This wacky British quartet plays Beefheart-inspired avant-pop with goodnaturedly surreal lyrics. The low-budget Mud on a Colon is shambolic and unfocused, with little to distinguish it from scads of less-talented UK indie combos. But the subsequent Quirk Out, smartly produced by Hugh Jones, is a delight, channeling the band’s boundless energy into a more disciplined and rewarding direction. Highlights include the hiccupy Yank-bashing caricature “Buffalo,” the quasi-vulgar litany-of-bodily-functions “Everything in Its Place” and the uncharacteristically melodic, introspective “Our Fathers.”

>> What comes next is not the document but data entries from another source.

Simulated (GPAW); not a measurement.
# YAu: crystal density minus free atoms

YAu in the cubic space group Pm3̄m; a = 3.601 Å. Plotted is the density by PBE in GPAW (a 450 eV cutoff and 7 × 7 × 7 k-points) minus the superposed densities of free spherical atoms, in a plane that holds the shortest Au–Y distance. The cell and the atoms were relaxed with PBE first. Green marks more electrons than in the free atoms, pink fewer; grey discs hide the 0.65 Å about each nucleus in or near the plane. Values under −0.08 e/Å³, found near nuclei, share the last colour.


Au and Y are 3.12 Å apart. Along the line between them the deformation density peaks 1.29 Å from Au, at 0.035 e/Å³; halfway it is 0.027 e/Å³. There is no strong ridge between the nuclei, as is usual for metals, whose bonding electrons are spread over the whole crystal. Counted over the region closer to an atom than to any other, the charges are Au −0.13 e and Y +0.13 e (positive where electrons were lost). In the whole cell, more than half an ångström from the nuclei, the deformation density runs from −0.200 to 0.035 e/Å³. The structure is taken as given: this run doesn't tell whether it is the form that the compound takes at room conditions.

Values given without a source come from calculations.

A Fierce Pancake (the US version reprises “Buffalo”) strips away still more surface kookiness, revealing some memorable melodies and genuinely inventive instrumental work (particularly from guitarist Chris Salmon). And, while vocalist Mick Lynch’s absurdist lyrics are as full of puns and non sequiturs as ever, they’re also cogent statements — as in “Chaos,” which bemoans Britain’s sinking-ship economy via a metaphorical sea chantey, and “Bone,” which builds a convincing case against human evolution.
“Buffalo” also appears, in a January 1986 live version, on The Peel Sessions EP, along with three other tunes.